Brexit, how will this affect the housing market?
Brexit might be a dirty word for many, but the truth is come October 31st 2019 – it’s happening. There is a huge amount of uncertainty that has waved across the nation, and we know it’s expected to touch on many areas of the UK’s economy. Since the 2016 referendum, one of the most talked about areas to be affected is the housing market. Here we look at what could unfold in the coming months.

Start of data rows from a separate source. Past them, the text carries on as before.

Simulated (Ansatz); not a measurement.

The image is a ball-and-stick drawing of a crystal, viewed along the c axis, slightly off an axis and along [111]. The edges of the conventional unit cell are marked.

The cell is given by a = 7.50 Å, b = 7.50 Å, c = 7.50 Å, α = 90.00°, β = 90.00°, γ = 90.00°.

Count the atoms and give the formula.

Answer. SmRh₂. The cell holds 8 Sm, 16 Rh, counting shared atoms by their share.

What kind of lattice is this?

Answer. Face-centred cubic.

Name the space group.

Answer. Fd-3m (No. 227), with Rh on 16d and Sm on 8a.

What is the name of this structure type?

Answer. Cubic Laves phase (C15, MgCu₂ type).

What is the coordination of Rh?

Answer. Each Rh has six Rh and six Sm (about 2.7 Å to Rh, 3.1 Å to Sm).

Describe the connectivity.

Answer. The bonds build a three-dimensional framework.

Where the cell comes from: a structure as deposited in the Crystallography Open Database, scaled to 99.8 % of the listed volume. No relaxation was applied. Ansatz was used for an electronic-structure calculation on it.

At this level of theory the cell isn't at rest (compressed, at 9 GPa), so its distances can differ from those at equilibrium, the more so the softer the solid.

How is Brexit affecting house prices?
The property market has been wavering since the referendum in June 2016. Looking at the UK as a whole, house prices were up 8.17% in the year ending June 2016. A year later they had only risen 4.13%, and in the year ending June 2018 the figure stood at 3.03%. Feelings about slowing house price inflation will depend on your position in the property market. Although for most homeowners and landlords, a slowing housing market is rarely a good thing.
Deal or no deal?
It’s clear to see that Brexit uncertainty is holding back activity in the market, as buyers and sellers sit tight. Ultimately, not much is happening. Homeowners aren’t selling, buyers are holding off buying, and people are generally waiting to see how things play out. The truth is no-one really knows what impact Brexit will have, and so it seems the traditional British ‘buckle up’ process has come into play.
The good news
Don’t worry, there is some light at the end of the tunnel. It’s important to remember that the fundamentals that drive house price growth remain the same – limited supply and historically low interest rates. So, it’s unlikely we’ll see a house price crash unless these factors change significantly. This means renters are unlikely to see a sudden increase in rent, and homeowners are unlikely to suddenly be in negative equity.